Moving on to the bad news, a group of researchers from the UK have published a paper entitled “Eight Friends Are Enough: Social Graph Approximation via Public Listings” (read it here – PDF warning). According to this paper, the fact that search engines display data about your Facebook profile poses a security risk. The data one can attain with a simple Google search for example can be used to perform targeted phishing attacks.
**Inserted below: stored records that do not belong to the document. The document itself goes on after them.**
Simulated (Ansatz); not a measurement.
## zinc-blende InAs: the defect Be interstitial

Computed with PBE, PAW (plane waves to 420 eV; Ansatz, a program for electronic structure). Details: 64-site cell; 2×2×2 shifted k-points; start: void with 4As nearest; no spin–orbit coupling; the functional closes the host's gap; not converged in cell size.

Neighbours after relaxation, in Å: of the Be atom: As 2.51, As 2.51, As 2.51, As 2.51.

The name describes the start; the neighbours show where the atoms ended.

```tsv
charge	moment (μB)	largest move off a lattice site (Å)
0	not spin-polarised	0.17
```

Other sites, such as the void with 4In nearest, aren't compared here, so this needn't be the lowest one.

Researcher Joseph Bonneau comments: “We focused on inferring information about a whole social graph...lists of every person and the connections between them. On the question of whether someone is a very important [or well-connected] person is difficult to tell with their specific profile, even if you have access to it. Facebook makes it difficult to crawl [this information], but it's easy to do in public search listings. You could do targeted phishing attacks if you knew people's [Facebook] friends and claim to be their friend.”

The uninterested news: Facebook is testing out a new ad layout that would have 5 ads (as opposed to just 3) with a wider layout displayed on the site. The following statement has been issued by Facebook, as reported by Chris Crum: “Facebook recently began testing a module that appears periodically in the right-side ad space that show relevant content in addition to the ads that would normally appear there. This content includes Facebook Pages of which a user's friends have become a fan, Events that a user's friends are attending, and people who are friends of a user's friends. While the advertisements are paid placements, the content is not, and is part of Facebook's ongoing efforts to surface relevant content and friend information in more places on the site. As with all tests, Facebook will evaluate user responses and make ongoing modifications to the features of the module.”



Tags: Facebook, Microsoft, Microsoft Malware Protection Center, Phishing, Ad Format
About the author: George Norman
George is a news editor.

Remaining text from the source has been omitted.